3D Technology & Architecture

santyhammer · May 19, 2007

I think the R600 should be faster than the 8800GTX... It can use GDDR4, doubles the stream units and bandwith is a lot more... I suspect the problem are some immature drivers ( and also immature DX10 ). All the new things need to mature a few before to start serious benchmark test... I remember when Metal Gear Solid came to PC.. the Psychomantis invisibility cubemap made my PC almost to hang due to the bad speed... one year after went like silk. Vista and the Catalyst need some time to be well optimized.

I'm gonna buy a R600 definitely because:

1) Is cheaper than the NVIDIA ones.

2) The preliminary benchmarks don't make it justice ). Let's wait a few so the drivers and test mature a bit ( personally I'll wait for 3dmark 2007 before to judge the R600 performance ). Speed is not important for me, I just want alll the DX10 features at low cost.

3) Comes in AGP ( or almost is what I saw here http://xtreview.com/addcomment-id-2...-HD-2900-XTX-and-AGP-Radeon-HD-2600-2400.html ) becase I lack a PCI-E motherboard. The 2600HD Pro looks very nice for me... no need for external power connection, 128bits GDDR3 1Ghz memory, passive silent dissipator, small and nice.

4) I saw that wonderful terrain tessellation and Humus said wasn't made with the GS so I bet the R600 has a tessellator which I want to play with! If the R600 GS if is really better than the 8800 will help too.

5) The HDMI and integrated "sound card" looks good.

6) Its new AA modes are very interesting.

So i'm trying to decide if I must get that 2600HD Pro or to wait a few and get a Barcelona CPU with a DX10 integrated VGA in the motherboard! ( or pray to NVIDIA so they release the 8600 in AGP! )

Unknown Soldier · May 19, 2007

By the time there is a use for GS at the limits Humus explained, Nvidia might have a proper solution at hand. I doubt they are sleeping at the moment, and also doubt there'll be a 8900 whatever. I expect them to be working on the Next Gen Card.

US

Nick · May 19, 2007

I'm surprised nobody has mentioned the scalar architecture yet. G80 at 1.35 GHz can deliver 346 GFLOPS all the time, R600 at 742 MHz can drop to 95 GFLOPS for shaders with all dependent scalars. To reach its peak performance of 475 GFLOPS it needs 5 independent scalars every clock cycle (multiply-add dependencies are ok).

While I'm confident that driver improvements can offer some nice speedups, that worst case which is less than a third of G80's performance still exists. Frankly, I don't know of any reason to prefer a VLIW architecture over a scalar one.

Anyway, am I exxagerating the importance of this or is it indeed one of the primary reasons R600 doesn't compete with GTX and Ultra?

ERP · May 19, 2007

For the most part shaders work on vectors anyway. I very much doubt you will see anything close to the worst case in any useful shader.
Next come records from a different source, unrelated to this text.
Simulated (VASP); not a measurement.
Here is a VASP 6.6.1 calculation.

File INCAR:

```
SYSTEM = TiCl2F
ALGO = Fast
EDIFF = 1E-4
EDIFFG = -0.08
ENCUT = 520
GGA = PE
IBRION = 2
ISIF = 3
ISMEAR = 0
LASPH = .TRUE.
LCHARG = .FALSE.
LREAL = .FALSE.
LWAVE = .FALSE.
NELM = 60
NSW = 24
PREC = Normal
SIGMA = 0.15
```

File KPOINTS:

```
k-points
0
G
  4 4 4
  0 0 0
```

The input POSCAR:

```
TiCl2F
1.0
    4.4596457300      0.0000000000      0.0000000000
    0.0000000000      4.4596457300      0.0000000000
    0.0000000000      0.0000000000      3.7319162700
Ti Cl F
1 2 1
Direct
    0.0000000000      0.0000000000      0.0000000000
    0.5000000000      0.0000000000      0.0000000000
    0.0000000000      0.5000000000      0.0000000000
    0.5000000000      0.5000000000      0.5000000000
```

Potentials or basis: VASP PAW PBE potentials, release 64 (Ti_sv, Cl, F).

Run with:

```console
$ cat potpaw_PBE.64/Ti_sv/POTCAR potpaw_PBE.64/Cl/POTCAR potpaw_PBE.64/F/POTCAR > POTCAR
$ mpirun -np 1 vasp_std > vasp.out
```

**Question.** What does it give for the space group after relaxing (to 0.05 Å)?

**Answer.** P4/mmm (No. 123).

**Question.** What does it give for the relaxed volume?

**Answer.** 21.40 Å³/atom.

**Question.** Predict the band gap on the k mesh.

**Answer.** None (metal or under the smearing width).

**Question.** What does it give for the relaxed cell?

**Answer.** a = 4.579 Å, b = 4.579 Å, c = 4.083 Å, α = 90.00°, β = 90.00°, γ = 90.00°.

What surprises me is the lack of benchmarks that eyplain the differences in performance between the expected results and the measured results. It surprises me that sites don't do things like run a relatively standard shader, then progressively modify the shader to ascertain what stops it from hitting it's peak.

As a dev I do things like reduce texture resolution to all the way down to the minimum possible on the hardware to ensure the texture is in the cache. I run in progressively smaller windows (down to 1x1) to isolate the performance of the Vertex shader. I remove texture reads and ALU instructions to try and understand what the bottle necks are.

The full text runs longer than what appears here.